In this article, we would cover how to monitor device events with udev. Prior to Linux Kernel 2.6, we had DevFS for device management. But, ever since we use udev. One of the advantages of using udev over DevFS - udev mainly runs in userspace while DevFS would run in kernel space. It is also responsible for managing device nodes in /dev directory.
All the device related events are received by udev daemon. When we add/remove or change the state of a device, it leads to a specific device event which is then matched with a set of rules to identify the device. And, these rules are there in
/lib/udev/rules.d/ directory. Use the following code to list all the rules files in the directory -
ls -l /lib/udev/rules.d
Now, for instance - we want to check what all rules are there in the file usb_modeswitch file. Use
cat command-line utility -
cat /lib/udev/rules.d/40-usb_modeswitch.rules | less
Here, you would find a list of device names along with Vendor ID and Product ID. One thing we must remember here that, rules files should always end with
.rules extension. We will cover more about it coming articles. For the purpose of the article, we stick with monitoring device events. Its just that you got to know a bit about how things work in the background.

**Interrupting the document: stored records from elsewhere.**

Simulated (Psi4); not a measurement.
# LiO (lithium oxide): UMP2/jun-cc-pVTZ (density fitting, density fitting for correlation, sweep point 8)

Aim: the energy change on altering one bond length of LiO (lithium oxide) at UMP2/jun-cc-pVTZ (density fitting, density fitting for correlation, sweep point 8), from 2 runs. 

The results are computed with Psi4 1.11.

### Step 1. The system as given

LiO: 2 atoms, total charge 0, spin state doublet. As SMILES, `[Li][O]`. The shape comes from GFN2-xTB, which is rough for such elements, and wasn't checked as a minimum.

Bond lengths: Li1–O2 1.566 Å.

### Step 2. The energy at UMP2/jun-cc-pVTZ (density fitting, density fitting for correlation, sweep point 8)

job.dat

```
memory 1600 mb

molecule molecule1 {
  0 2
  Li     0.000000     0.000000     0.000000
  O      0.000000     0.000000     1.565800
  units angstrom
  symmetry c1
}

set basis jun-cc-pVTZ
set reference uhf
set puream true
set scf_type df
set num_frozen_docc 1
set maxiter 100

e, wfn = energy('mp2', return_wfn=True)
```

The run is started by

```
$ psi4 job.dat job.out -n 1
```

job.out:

monitor device events with udev
To monitor device events with udev, we need to use a device management tool - udevadm. Use the following code -
And, leave it running in the terminal and then add a USB drive to see the output from udevadm. When we use
monitor with udevadm - it displays information about Kernel both uevent and udev event. udev event triggers after it has processed a rule.
We can also use following options with
udevadm monitor. First of those is -k
udevadm monitor -k
It will display information related to kernel uevents.
Second, -u to display information after udev has processed a rule.
udevadm monitor -u
Third, to display properties of a device event use -p
udevadm monitor -p
In conclusion, we have covered how to monitor device events with udev here.